Niasse returned to Senegal in August 2012. Was he concerned his chance to establish a foothold in the game on this continent had just slipped through his fingers?
“It was very difficult when I had to go back,” says Niasse. “If you have been to a professional team in Europe and have to return to Africa to start again [he pauses and exhales, an indication of his exasperation] people will not trust you anymore.
“They will say, ‘He went and came back, so that means he is not good enough’.
“I had to prove a lot of things.
“Deep down I had to be strong, very strong, to show people I could do it, and to show myself I could do it.
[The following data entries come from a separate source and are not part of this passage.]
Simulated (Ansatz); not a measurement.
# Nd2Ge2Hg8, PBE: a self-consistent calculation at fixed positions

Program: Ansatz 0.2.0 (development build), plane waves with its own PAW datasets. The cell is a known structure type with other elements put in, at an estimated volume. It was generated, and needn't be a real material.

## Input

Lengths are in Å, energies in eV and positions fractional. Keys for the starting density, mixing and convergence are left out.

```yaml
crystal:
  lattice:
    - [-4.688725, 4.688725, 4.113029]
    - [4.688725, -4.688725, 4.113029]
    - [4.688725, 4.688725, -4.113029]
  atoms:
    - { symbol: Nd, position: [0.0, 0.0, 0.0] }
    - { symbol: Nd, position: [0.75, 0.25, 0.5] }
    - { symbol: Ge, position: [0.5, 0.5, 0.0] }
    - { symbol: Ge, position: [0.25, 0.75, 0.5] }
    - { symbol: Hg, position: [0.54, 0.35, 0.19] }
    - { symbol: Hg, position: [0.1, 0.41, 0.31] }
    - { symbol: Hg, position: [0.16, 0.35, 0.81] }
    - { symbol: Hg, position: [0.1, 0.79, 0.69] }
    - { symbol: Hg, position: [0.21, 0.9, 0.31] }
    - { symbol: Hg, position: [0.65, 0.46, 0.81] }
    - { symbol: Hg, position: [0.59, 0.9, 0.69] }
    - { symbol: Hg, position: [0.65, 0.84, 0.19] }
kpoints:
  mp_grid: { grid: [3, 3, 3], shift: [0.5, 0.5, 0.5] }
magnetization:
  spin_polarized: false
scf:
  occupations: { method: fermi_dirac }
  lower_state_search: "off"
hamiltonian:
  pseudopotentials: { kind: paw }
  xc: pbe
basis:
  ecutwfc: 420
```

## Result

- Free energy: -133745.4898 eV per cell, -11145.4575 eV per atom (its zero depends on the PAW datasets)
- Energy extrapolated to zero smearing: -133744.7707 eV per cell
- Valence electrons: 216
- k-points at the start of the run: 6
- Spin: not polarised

“People didn’t say it to me directly, but I could tell by the looks on their faces, and the way they were behaving, they thought I was done. I was 22 and people believed that was it for me. But I thought, ‘If I made it to Norway, I can do it again’.”
Niasse attributes a portion of his indomitable spirit to the example set by the first Senegal national team to qualify for the World Cup finals.
He watched agog as a 12-year-old – “jumping around with everyone like a normal kid” – as his country reached the quarter-finals of the 2002 competition, having shocked defending champions France in the opening game.
“We love the national team in our country, it is very important in Senegal and you love all the players,” says Niasse.
“That was such a good period. Even if you did not appreciate what it all meant and the history, you understand it more when you grow up. That was the most important time for football in our country.
“It helps you understand… you need to fight for everything to get where you want to be.”
Serendipity intervenes in most footballers’ careers, at one stage or another.
For Niasse, his moment of fortune came when compatriot and former Brentford and Reading defender Ibrahima Sonko saw him shine in a match for Ouakam.
Sonko was plying his trade for Akhisar Belediyespor in Turkey, and he quite fancied Niasse would score goals for the Super Lig club.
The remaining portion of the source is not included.